Graduating into the position of de facto curator of the museum in 1973. Gavin promptly took it upon himself to lead the forgotten institution out of exile.
He then learned just how exasperating Harvard could be: "I tried to find the seat of power--formally, informally... I tried very hard." Gavin found nothing but what he saw as inertia and indifference. All the while, he was preparing a list of embarrassing questions to ask the administration: What part had Lowell's widely recognized personal prejudices played in the apparently systematic sabotage of Semitic studies at Harvard during the '20s and '30s? Why was the University no longer picking up the tab for heating and maintenance as Eliot had promised in 1903? How did Bundy almost get away with selling the building in 1958?
Gavin posed some of his most aggressive queries in the newsletters he began producing in the early '70s, nestled in innocuous cloud-balloons in the corners of his whimsical covers drawings: "Does Harvard's treatment of Mr. Schiff's gift warn would-be donors?" The great philanthropist had died bitter and disappointed in 1920 after seeing the University turn its back on his generosity.

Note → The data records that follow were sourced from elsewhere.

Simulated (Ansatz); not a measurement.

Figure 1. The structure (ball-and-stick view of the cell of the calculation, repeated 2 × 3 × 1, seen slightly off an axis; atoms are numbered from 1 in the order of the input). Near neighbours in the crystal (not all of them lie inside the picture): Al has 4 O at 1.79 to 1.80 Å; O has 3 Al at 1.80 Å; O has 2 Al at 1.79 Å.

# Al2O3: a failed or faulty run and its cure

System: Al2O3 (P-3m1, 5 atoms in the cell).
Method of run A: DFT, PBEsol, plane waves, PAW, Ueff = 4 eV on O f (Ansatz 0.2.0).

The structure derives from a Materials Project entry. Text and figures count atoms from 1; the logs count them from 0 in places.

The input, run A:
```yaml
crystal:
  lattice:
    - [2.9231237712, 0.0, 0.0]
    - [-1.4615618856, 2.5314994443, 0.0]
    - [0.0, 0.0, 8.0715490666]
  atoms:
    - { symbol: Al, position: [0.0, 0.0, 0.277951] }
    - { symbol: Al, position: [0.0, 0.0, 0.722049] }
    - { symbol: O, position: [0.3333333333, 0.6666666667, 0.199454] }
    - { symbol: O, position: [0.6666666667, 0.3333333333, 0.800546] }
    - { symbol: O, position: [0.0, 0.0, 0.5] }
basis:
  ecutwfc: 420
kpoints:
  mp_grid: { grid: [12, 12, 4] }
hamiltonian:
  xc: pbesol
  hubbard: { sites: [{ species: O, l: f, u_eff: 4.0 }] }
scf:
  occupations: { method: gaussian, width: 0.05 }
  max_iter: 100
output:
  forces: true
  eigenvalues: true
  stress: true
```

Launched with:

The human side of his museum's roller-coaster history means a great deal to Carney Gavin. A bluff, bulky, gigantically affable man, he makes friends--and remembers their names--with instinctive ease. He saw that his cause carried little weight among the administrators: he had no money. So Gavin, a practicing Catholic priest, turned to his last resource: people. He marshalled a vast army of eager volunteers out of thin air, and by the mid-'70s, hundreds of area professionals and students were helping him put his museum back together again. He once even piled the entire Harvard football team into a truck and sent it off to Brandeis to retrieve a long-lost collection.
Gavin also made friends with his upstairs neighbors, the scholars of the Center for International Affairs. He invited them to get-togethers and dropped subtle reminders that the building did not really belong to them.